Urindanger, the screen name for Di Dang, is seen on the left during an online poker game. Di and his brother Hac are professional poker players and have won millions.
Urindanger, the screen name for Di Dang, is seen on the left during an online poker game. Di and his brother Hac are professional poker players and have won millions.
The thought of betting one’s lifetime savings on one hand of cards would be terrifying to most, but for the Dang brothers, gambling hundreds of thousands, even millions, of dollars playing online poker is just another day on the job.

Di (top) and Hac Dang have won millions of dollars playing online poker.
Di (top) and Hac Dang have won millions of dollars playing online poker.
The “grind,” as they call it, has been very good to Di and Hac, with some estimating their total winnings at over $15 million since 2004.

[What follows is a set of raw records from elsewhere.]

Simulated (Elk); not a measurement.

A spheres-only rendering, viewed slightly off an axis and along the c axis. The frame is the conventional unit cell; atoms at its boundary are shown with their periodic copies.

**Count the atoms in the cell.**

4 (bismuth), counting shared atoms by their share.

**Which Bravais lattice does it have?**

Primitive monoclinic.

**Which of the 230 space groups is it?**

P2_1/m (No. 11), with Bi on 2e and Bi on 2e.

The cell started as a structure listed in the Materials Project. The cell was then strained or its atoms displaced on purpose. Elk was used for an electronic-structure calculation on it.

“It isn’t really gambling. It was more of a grind,” said Di, who is 28 and the older of the two by a year. “It was very strategic and numbers based. We’re gamblers like people who invest in real estate or the stock market. They buy a ton and win 55 to 60 percent of the time. In the long run, the wins make up for the losses and more. We win 55 to 60 percent of our sessions.”

The two Vietnamese-Americans started playing online poker while engineering students at the University of Virginia (U.Va.). At first it was small bets, but they soon realized they could do pretty well.

They say their timing could not have been better. When they started, online poker was fairly new, the economy was doing well, and there were a lot of “fish,” a poker term for someone who really doesn’t know how to play but is eager to risk money.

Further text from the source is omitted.